Just last term, during the school break, I discussed with my busy son Tsoof how to prepare for his last term of school. Because he is a busy kid who performs and rehearses during school hours, he misses many hours and even whole days of school (not to worry – although he has missed many days, he has received an academic excellence award).
The reason I talked to him about it was that the previous term had been too hectic and there had been mornings when he had gotten up and lacked his usual spark about going to school “Yay, today I have…” He had been nearly exhausted, so I hoped that preparing for his last term would make it easier on him.
Tsoof was very surprised when I opened his diary and a calendar and showed him what his term was going to look like. His school fees had provided for a diary. Tsoof’s diary was a very good one, I must say, but it was empty most of the year, because the students are not allowed to write anything in it but school-related entries.
I find this silly, because when I coach teenagers on their organization skills, they always need to use another diary system, since they are not allowed to use the school diary. I help them organize their schooling and they cannot use the school diary to do it, so what is the point?
For a while, when I told him we were going to spend some time during the break studying his next term’s math, he was very unhappy about it.

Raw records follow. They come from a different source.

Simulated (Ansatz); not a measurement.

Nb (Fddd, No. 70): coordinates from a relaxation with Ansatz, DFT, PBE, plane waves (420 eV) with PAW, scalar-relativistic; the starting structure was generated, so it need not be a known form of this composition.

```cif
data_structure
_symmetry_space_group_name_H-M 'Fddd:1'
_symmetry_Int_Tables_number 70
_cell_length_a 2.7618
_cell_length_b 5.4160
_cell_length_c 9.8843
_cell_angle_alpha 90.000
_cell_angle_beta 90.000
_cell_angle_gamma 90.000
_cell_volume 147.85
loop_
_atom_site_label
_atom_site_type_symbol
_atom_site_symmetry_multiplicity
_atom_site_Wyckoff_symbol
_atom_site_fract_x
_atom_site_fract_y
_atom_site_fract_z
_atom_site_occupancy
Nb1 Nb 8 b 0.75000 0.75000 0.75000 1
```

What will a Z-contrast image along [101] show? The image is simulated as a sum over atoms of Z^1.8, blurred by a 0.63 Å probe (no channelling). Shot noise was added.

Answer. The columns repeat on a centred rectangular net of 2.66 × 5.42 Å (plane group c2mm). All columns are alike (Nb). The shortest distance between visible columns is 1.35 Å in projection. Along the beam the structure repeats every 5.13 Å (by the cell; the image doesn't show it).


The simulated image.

“Mom”, he said, “I hate being in class and doing nothing because I’ve already finished the chapter earlier”.
Makes sense, right?
Kids find it hard to plan, because they do not have the ability to put all the factors into the plan (experience, experience). Going over Tsoof’s diary, I showed him that since he was going to miss 20 days out of 40 days of term for all the scheduled rehearsals and performances (not counting the ones they announce two days ahead of time…). He was going to miss half of all his subjects in class. Tsoof understood immediately he was going to play “catch up” the other half of the time.
He stopped protesting and finished 8 of 16 chapters in math during the school break.
When I compare my kids, I can see that although they are all very smart kids and academically successful (and socially, emotionally and obviously I love them and I am not objective), they do not have the same organization and planning skills. My 20-year-old daughter Eden is so organized she managed to work full time in a very demanding job, study psychology full time and get 100% and 99% on two of her university assignments. If Tsoof had to do what she did, he would not have a chance.
At the age of 13, Eden was exactly like Tsoof. She could not plan ahead very well, much like most of the kids and teens I work with.
How to raise organized kids
Kids are not born with organizing and planning skills and do not automatically adopt them, even if their parents are planning junkies. They need to be taught how to be organized gradually, as their mental abilities develop.
The first stage of teaching organization skills is to “walk the talk”. It is impossible to teach kids to plan if you do not plan your tasks and cannot be a role model. In our house, I am the diary and calendar person, so I am the person responsible teaching the kids how to plan and organize.
The second stage of teaching kids planning skills is to expose them to your plans and your planning process. Show them how you plan things, describe your strategies and tell them about successes and achievements that were due to your planning skills. I tell my kids about my wonderful relationship with the editor of a magazine I write for. I am one of the few writers she loves to work with, because I send my articles 3 weeks to a month before their due date. I always set “Ronit’s due date” for every task 2 weeks to 3 weeks before the external due date. My older daughter Eden (aka Super Girl) has adopted this technique and it works even better for her.
The third stage of teaching kids planning skills is to guide them through simple planning tasks. This process is the longest and most daunting, but it is essential. When your kids plan a party, you do not tell them to do it all themselves. You sit with them, ask questions, highlight things kids may not be able to think of, show them how to write their plan down and teach them how to make a “to do” list. Next time there is a party, you back off just a little bit. When your kids are ready, they will take more of this responsibility. If they are not ready, it only means they need your guidance for a bit longer.
The fourth stage is something I recommend, but it is not essential in developing organization skills, but more so in maintaining and updating them. Even if your kids can plan everything by themselves, they would love to know you are there to help them. Tell your kids that if they need any help, you will be there for them. Sometimes, just saying this can make them feel confident enough to do better planning (everyone works better when relaxed). It also keeps you in the loop and gives you permission to suggest more tips and ideas. I learn new planning and organizing tips all the time and my daughter is always happy to hear about them.